2.2 - electrons, bonding and structure Flashcards
An electron shell is made up of atomic orbitals with the same principal quantum number, n. Within each shell, orbitals of the same type are grouped together as a sub-shell. Each sub-shell is made up of one type of atomic orbital only. So, there are s, p, d and f sub-shells. What does figure 1 show? (see page 78)
Figure 1 shows the orbitals available in the first three shells:
- each orbital is shown as a box that can hold a maximum of two electrons
- each shell gains a new type of sub-shell
The sub-shells within a shell have different energy levels. Within a shell, the sub-shell energies increase in the order s, p, d and f. Draw a diagram showing the order of these energy levels. (See figure 2 on page 78)
–diagram–
What is the set of rules for working out the election configuration called?
the Aufbau principle
The electrons in the shells of an atom are arranged as follows (include information about sub-shells):
- electrons are added, one at a time, to ‘build up’ the atom
- the lowest available energy level is filled first. You can consider this level as being closest to the nucleus
- each energy level must be full before the next, higher energy levels start to fill
Sub-shells are made up of several orbitals, each with the same energy level:
- when a sub-shell is built up with electrons, each orbital is filled singly before pairing starts
- the 4s orbital is at a slightly lower energy level than the 3d orbital. This means 4s will fill before 3d.
Turn to page 79. Figure three shows how the electron configuration is built up for the elements B, C, N and O. What three things do you notice?
1) orbitals fill from the lowest energy level upwards
2) the 2p-orbitals are filled singly before pairing starts at oxygen
3) paired electrons have opposite spins
Turn to page 79. Table 1 shows the electron configurations for atoms of B, C, N and O. Notice that each occupied sub-shell is written in the form nx to the y, where:
n is the shell number
x is the type of orbital
y is the number of electrons in the orbitals making up the sub-shell
When are ions formed?
When atoms lose or gain electrons.
What will the electron configuration show when atoms are ionised to become positive ions?
If atoms are ionised to become positive ions, then the electrons found in the highest energy levels are lost first. The electron configuration will therefore show fewer electrons at the highest energy levels.

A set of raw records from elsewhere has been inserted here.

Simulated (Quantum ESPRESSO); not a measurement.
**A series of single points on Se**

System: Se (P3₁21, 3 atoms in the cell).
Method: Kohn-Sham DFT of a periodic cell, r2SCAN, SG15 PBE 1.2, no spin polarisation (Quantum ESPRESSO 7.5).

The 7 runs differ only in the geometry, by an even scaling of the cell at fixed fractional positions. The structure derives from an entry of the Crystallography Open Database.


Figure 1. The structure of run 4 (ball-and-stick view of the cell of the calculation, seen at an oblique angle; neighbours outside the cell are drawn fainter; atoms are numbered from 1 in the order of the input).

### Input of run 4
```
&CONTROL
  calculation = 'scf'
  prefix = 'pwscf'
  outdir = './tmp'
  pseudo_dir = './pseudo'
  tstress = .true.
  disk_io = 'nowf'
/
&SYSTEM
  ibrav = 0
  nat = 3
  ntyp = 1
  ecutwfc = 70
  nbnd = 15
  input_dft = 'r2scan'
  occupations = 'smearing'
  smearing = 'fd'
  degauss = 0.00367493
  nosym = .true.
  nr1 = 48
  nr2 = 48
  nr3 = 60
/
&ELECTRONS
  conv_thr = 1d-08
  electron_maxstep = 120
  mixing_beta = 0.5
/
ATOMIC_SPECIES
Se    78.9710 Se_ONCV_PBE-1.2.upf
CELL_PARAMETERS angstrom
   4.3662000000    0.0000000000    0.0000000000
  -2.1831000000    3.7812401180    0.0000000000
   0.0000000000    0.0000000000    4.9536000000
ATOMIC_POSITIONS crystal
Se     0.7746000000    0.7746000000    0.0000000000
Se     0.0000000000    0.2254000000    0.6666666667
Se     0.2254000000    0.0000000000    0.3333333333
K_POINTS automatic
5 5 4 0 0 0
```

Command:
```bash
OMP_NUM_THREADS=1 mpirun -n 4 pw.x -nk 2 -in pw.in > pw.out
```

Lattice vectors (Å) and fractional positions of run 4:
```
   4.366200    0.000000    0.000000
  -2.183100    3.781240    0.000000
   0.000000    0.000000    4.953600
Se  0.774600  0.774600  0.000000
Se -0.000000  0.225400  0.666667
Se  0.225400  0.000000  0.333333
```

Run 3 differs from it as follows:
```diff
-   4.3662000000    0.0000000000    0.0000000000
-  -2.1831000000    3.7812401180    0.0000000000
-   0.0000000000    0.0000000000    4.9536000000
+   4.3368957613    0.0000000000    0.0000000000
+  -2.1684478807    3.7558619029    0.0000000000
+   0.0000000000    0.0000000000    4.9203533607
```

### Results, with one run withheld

What happens to electron configuration when atoms gain electrons and become negative ions?
When atoms gain electrons and become negative ions, the extra electrons will continue to fill the sub-shells in the same way shown in table 1.
Why do elements react and bond together? (brace yourself)
Chemical reactions are often accompanied by electron transfers. Elements involved in chemical reactions will often become more stable by combining with other elements or transferring electrons. The most stable and unreactive elements are the noble gases. These elements are stable because they contain a full outer shell of electrons. Other elements react in ways that allow them to end up with the electron configuration of a noble gas. The eight electrons in the outer shell of a noble gas (except helium) are made up of two in the s-orbital and two each in the three p-orbitals. During reactions, other elements will bond with a tendency to acquire this noble gas configuration. Although other orbitals can be used for bonding, the s- and p-orbitals are perhaps the most important, especially for the formation of compounds involving the first 18 elements.
How do elements have a tendency to bond?
Elements have a tendency to bond so that they acquire a noble gas configuration. A noble gas configuration is energetically stable.
What three main types of chemical bond are there?
Ionic, covalent and metallic.
When is a compound formed?
A compound is formed when atoms of different elements are chemically bonded together. In a compound, the atoms of the different elements are always in the same proportions. For example, H2O always has two hydrogen atoms to one oxygen atom.